If there are more exciting harpsichordists anywhere in the world these days than Mahan Esfahani, then they’ve yet to make their presence known (and they certainly haven’t made any commercial recordings). Following his stunning recording of the Bach Goldberg Variations for Deutsche Grammophon (B0025379-02), he now returns to Hyperion for what may be his most revelatory and satisfying recording yet.

In his charming and illuminating notes for the album, Esfahani explains that his interest in the music of the Elizabethan and Jacobean virginalists began so early that pieces by Mundy and Byrd appeared on his first recital as a harpsichordist when he was a 19-year-old sophomore at Stanford: “I probably did not play these pieces—or anything—particularly well (some might say not much has changed) but I do remember choosing to play them because I was fascinated by the intense power of a music I didn’t quite understand. It was around this time that my late mentor George Houle posed a serious question whilst we took one of our periodic walks in the Stanford hills: Would a culture that produced Shakespeare have produced merely second- or third-rate music?”

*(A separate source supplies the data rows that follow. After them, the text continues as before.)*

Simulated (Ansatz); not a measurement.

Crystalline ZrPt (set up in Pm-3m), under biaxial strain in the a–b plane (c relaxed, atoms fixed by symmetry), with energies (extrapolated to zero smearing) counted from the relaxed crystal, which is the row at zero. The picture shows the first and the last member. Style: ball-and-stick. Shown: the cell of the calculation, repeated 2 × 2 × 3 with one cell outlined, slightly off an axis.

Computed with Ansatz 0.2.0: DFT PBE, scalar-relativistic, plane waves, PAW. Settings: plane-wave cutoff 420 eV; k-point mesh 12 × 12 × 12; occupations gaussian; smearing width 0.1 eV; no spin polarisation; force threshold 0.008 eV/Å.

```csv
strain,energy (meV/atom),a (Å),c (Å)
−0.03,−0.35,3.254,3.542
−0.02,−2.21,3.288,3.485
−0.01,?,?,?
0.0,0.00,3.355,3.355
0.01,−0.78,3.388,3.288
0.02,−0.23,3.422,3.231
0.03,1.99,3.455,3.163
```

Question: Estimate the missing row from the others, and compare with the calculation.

While the individual glories of the album are too numerous to enumerate in any detail, the two works by William Byrd—including the Nynth pavian and galliarde, whose subtitle gives the album its name—are worthy of special mention, beginning with the fantasy on the rising and falling hexachord, Ut, re, mi, fa, sol, la, which the harpsichordist considers the composer’s masterpiece (and from the way he plays it, it’s hard to disagree). And if there were any lingering doubts that Byrd was one of the first great keyboard composers, the Passinge mesures allays them in what Esfahani rightly calls “a web of magic so incandescent that there is energy emitting from every passing dissonance, every new motif, every unleashed torrent of semiquavers, before returning to the quiet repose of the ancient, noble dance.”

Much of what makes the collection so enjoyable is the physical sound of Esfahani’s instrument, a double manual built in Oxford in 1990, based on a harpsichord made by Carl Conrad Fleischer in Hamburg in 1710. In addition to its clarity and crispness, there’s an embracing warmth and richness that makes it ideally appropriate for the two items by John Bull—“If Byrd is the Bach of the virginalists, then Bull is their Schumann”—particularly in the Chromatic pavan and galliard, which ranks with the most harmonically wacked-out music of Bull’s contemporary Carlo Gesualdo. The colors which the instrument produces also do very handsomely by Thomas Tomkins—“their Debussy”—most obviously in the startlingly intricate and inventive variations on Barafostus Dream which serves as the album’s arresting curtain-raiser.

Scattered among the masterpieces are delightful miniatures like Farnaby’s Nobodyes Gigge and Why aske you, the anonymous The Scottish gigg, and John Dowland’s version of the familiar Can she excuse my wrongs?, which are all dispatched with the same verve and meticulous attention to detail. Moreover, the sequence of pieces is so carefully chosen that the album coheres beautifully as an album, which can be listened to from beginning to end without the slightest hint of listener fatigue.

Even those whose opinions about the instrument were shaped by Wanda Landowska’s great clanking monstrosity—or Beecham’s notorious quips—need to place themselves in the hands of the harpsichord’s most persuasive living advocate to have their minds put right forthwith.